How CloudWatch alarms detect Amazon ECS deployment failures - Amazon Elastic Container Service

How CloudWatch alarms detect Amazon ECS deployment failures

You can configure Amazon ECS to set the deployment to failed when it detects that a specified CloudWatch alarm has gone into the ALARM state.

You can optionally set the configuration to roll back a failed deployment to the last completed deployment.

The following create-service AWS CLI example shows how to create a Linux service when the deployment alarms are used with the rollback option.

aws ecs create-service \ --service-name MyService \ --deployment-controller type=ECS \ --desired-count 3 \ --deployment-configuration "alarms={alarmNames=[alarm1Name,alarm2Name],enable=true,rollback=true}" \ --task-definition sample-fargate:1 \ --launch-type FARGATE \ --platform-family LINUX \ --platform-version 1.4.0 \ --network-configuration "awsvpcConfiguration={subnets=[subnet-12344321],securityGroups=[sg-12344321],assignPublicIp=ENABLED}"

Consider the following when you use the Amazon CloudWatch alarms method on a service.

  • The bake time is a period of time after a new service version has scaled out and the old service version has scaled in, during which Amazon ECS continues to monitor the alarm associated with the deployment. Amazon ECS computes this time period based on the alarm configuration associated with the deployment.

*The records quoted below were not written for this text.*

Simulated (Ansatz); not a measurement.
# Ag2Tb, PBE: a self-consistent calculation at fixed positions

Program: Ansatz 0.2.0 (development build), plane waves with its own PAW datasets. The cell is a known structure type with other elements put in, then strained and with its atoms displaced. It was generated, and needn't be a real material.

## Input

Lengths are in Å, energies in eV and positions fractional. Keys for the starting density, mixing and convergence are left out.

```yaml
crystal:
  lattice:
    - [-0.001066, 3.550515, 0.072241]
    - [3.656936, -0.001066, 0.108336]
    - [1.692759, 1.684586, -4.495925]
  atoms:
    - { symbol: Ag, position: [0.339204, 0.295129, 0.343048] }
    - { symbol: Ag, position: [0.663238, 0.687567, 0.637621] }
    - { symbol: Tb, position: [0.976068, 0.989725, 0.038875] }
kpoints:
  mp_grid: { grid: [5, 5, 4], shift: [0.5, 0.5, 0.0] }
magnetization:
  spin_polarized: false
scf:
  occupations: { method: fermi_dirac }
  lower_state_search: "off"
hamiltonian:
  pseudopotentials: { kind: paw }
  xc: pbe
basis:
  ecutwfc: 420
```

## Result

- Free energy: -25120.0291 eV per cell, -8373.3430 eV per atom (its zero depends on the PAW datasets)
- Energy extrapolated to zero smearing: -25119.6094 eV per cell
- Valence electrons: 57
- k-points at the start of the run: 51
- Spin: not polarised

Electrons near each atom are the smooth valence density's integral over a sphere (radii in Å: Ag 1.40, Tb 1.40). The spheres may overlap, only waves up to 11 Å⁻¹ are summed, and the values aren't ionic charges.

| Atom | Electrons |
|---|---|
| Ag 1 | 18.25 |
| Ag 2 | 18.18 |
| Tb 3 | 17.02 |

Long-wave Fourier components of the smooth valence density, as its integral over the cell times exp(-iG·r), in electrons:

  • The deploymentConfiguration request parameter now contains the alarms data type. You can specify the alarm names, whether to use the method, and whether to initiate a rollback when the alarms indicate a deployment failure. For more information, see CreateService in the Amazon Elastic Container Service API Reference.

  • The DescribeServices response provides insight into the state of a deployment, the rolloutState and rolloutStateReason. When a new deployment starts, the rollout state begins in an IN_PROGRESS state. When the service reaches a steady state and the bake time is complete, the rollout state transitions to COMPLETED. If the service fails to reach a steady state and the alarm has gone into the ALARM state, the deployment will transition to a FAILED state. A deployment in a FAILED state won't launch any new tasks.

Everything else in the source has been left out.